Sarah van Sonsbeeck (1976, Utrecht, The Netherlands) studied architecture at TUDelft (MA) and art at the Gerrit Rietveld Academie (BA). In 2008 - 2009 she was a resident at the Rijksakademie van Beeldende Kunsten,Amsterdam.
Fundamental to Sarah van Sonsbeeck's artistic exploration is the investigation of the formal and conceptual qualities of gold. She uses gold as a medium for minimalist works which engage in a dialogue both with their surroundings and topical issues. Taking the gold bar as a standard, the artist repeatedly shapes different states of the material in her works. As such, Van Sonsbeeck allows the gold to take on many different shapes and forms, from a puddle on the floor to a finely woven tapestry. Van Sonsbeeck succeeds in a critical as well as poetic artistic transformation of the historical foundation of our current financial system. For centuries, gold has been associated with wealth, power, and purity. Using gold as an artistic medium, she not only questions the value and worth of this material, but also of art itself.
Her work furthermore focuses on the thin permeable line between interior and exterior - without concern for the façade. This detour brings her to an investigation of the more immaterial side of architecture, in which she scrutinizes the small elements that determine how we live in our homes - the things the architects cannot control(such as the noise our neighbors make). She amplifies these elements and devises shields against them, but also welcomes the unpredictable and reveals the minute but intimate relationships between people who don't necessarily know each other. Sarah van Sonsbeeck practises architecture of the immaterial - though no less fundamental - kind.

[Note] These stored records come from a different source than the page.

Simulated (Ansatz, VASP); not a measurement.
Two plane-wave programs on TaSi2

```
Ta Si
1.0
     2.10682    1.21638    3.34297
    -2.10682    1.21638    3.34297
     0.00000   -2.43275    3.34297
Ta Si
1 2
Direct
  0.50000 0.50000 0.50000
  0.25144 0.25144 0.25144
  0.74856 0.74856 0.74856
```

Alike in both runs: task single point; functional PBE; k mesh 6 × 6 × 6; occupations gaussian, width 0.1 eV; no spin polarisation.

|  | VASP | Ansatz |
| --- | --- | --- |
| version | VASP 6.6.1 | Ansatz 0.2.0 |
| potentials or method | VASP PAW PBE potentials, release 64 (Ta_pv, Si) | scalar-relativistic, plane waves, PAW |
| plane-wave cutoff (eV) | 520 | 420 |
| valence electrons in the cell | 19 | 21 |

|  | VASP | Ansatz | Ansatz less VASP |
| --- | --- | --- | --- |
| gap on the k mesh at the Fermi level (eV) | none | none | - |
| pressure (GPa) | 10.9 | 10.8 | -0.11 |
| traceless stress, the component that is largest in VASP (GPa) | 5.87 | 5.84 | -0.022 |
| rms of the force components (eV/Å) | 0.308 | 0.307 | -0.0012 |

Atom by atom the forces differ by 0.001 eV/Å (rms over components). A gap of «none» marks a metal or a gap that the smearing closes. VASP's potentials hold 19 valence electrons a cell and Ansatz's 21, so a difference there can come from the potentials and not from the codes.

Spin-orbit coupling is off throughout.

She had solo and group exhibitions at the Annet Gelink Gallery, Amsterdam (2020, 2017, 2014), Oude Kerk, Amsterdam (2020, 2017), MAK Museum, Vienna (2019), Manifesta 12, Palermo (2018), De Nederlandsche Bank, Amsterdam (2013), Van Abbemuseum, Eindhoven (2012), Museum Boijmans van Beuningen, Rotterdam (2013), Stedelijk Museum, Schiedam (2012) Museum De Paviljoens, Almere (2009), Musem Abteiberg, Mönchengladbach (2011), the Stedelijk Museum, Amsterdam (2009).